There are at least three major types of propaganda in modern society.
- War propaganda (also termed psychological warfare, public diplomacy, psychological operations) consists of communicative campaigns designed to serve as auxiliaries in warfare. The typical techniques here are deception, defection, and other devices that help to weaken the adversary's power and to strengthen one's own forces. Propaganda is directed against enemy civilians and troops and to the home front in an attempt to fortify the morale. War propaganda is usually performed by the military; its deployment is limited to the time of crisis. War propaganda is applied in democracies as well as in authoritarian systems.
- “Sociological” propaganda in totalitarian regimes. Totalitarian regimes of the 20th century have intensively sought to create “a new mankind” by using propaganda and permanent persuasion. The population of National Socialist Germany or the Soviet Union, for instance, was exposed to constant propaganda. Every aspect of society was penetrated by persuasive communication to ensure the dominance of the ruling ideology and to make people act according to the wants and needs of the regime. The French sociologist Jacques Ellul termed this type of all-pervasive persuasion “sociological propaganda.”

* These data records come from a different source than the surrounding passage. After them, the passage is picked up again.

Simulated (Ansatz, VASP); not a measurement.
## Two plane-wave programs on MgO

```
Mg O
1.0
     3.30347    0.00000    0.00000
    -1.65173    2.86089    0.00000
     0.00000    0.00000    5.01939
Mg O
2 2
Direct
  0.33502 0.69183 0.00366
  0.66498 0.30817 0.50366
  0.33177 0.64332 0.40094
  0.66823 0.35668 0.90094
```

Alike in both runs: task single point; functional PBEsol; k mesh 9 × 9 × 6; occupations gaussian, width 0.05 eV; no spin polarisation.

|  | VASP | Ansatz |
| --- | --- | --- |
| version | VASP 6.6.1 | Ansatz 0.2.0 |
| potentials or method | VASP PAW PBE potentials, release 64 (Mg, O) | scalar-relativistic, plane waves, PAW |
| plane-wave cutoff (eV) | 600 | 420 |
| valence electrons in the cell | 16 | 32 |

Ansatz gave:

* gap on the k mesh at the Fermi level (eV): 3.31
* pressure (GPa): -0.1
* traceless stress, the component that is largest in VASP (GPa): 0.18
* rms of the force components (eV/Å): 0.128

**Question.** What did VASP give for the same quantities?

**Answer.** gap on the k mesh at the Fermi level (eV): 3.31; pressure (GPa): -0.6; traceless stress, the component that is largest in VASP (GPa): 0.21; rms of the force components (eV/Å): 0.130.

- Political propaganda in democracies. Some scholars define ongoing political contests in democracies, especially during election campaigns, as propaganda. When the term propaganda is used in this context, it reflects a close relationship to political communication, public relations, and campaigning and implies a rather weak impact on the audience. Competing parties openly admit that they try to persuade the electorate, and the media can comment freely on the various positions. Propaganda competes as one position among many on the market of opinions.
Origins of Propaganda
The Latin word propagare means “to spread out, to enlarge.” It has been used since the Middle Ages to characterize the missionary work of the Roman Catholic Church. The Spanish Carmelite Thomas A. Jesu published in 1613 a book titled De erigenda Congregatione pro fide propaganda, in which he made detailed suggestions for the improvement of missionary work. In 1622, Pope Gregory XV founded the Sacra Congregatio de propaganda fide (“holy congregation”), a secret board responsible for the missionary work of the Catholic Church. During the Enlightenment, many intellectuals identified this agency, which still exists today, as the center of the anti-Enlightenment. They considered propaganda to be a secret and dangerous technique for deluding the people and making them act against their will and their interests. Over time the word became a collective expression for all kinds of persuasive communication techniques directed at public opinion and was conceptualized as a specific means of political action that could be employed wherever political ideas were at stake.